A Mystical Evening at the Grove Park Inn
It was one of those rare evenings that you swear could never be repeated – then was.
In 1932 twenty-year-old Edgar Tafel stepped off the train in Spring Green, Wisconsin, and stepped into the world of Frank Lloyd Wright. Among the first class of apprentice architects who lived with and worked for the unpredictable Wright (who was strapped for cash at the time), Edgar remained with Wright until tensions between the two men prompted him to leave in 1941. After serving in World War II, Edgar carved a name for himself as a distinguished architect of more than 80 homes, 35 churches and three college campuses.
In 1994 Edgar Tafel came to the Grove Park Inn as our guest to reminisce about his years studying and working under Frank Lloyd Wright, including on such projects as Fallingwater and the Johnson Wax Building.
At least that was what the catalog description said.
What none of us gathered in the darkened Heritage Ballroom that night were expecting – or prepared for – was to see Frank Lloyd Wright take the stage.
As he spoke for nearly two hours that Saturday evening, in his soft, sincere voice, with no notes and no outline, Edgar Tafel became Frank Lloyd Wright. He looked like him, he sounded like him, he was him. No professor, no writer, no actor could have duplicated what Edgar Tafel did for us that evening – except Edgar Tafel.
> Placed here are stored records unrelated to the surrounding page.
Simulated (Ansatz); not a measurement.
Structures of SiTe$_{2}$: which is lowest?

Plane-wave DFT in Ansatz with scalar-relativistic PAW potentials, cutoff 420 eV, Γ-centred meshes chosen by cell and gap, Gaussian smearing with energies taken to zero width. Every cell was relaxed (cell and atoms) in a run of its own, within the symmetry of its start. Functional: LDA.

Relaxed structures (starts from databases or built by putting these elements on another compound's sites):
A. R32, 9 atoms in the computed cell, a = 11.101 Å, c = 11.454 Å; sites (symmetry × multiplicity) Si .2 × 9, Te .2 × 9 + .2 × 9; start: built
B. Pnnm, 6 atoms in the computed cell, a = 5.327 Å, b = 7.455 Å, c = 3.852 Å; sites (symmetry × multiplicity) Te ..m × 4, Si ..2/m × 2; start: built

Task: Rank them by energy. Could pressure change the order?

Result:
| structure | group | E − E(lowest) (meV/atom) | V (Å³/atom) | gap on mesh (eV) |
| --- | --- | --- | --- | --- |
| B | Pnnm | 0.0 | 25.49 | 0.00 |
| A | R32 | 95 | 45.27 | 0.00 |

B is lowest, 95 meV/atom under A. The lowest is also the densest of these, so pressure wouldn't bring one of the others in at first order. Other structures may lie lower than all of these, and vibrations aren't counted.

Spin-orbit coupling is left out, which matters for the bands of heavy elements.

A few years later Edgar eagerly returned to the Grove Park Inn, for he loved our group. Again he mesmerized us, but this time, unannounced, he brought along something very special, something no one had seen for decades.
Edgar brought a home movie shot in the 1930s of the apprentice architects at Taliesin taking a swim in the Wisconsin River.
Then, who should appear on the screen, but none other than the revered and sometimes feared Frank Lloyd Wright – in a classic, body-length swimming suit.
We sat spellbound, then began smiling, chuckling and, finally, even laughing out loud as we watched not the man knighted “the most important architect of the 20th century,” but Frank Lloyd Wright the man, the father, the teacher as he went swimming with his students.
Our friend Edgar Tafel passed away January 18th, at the age of 98. Edgar had preserved his memories of those years at Taliesin and of his own career as an architect in two books, “About Wright” and “My Years With Frank Lloyd Wright: Apprentice to Genius.” But for those who had the opportunity to see, to hear and to speak with Edgar Tafel those two magical evenings at the Grove Park Inn, he had also carried us inside the world – and the mind – of Frank Lloyd Wright.
See you in a few weeks at the Grove Park Inn – where the unexpected always seems to happen.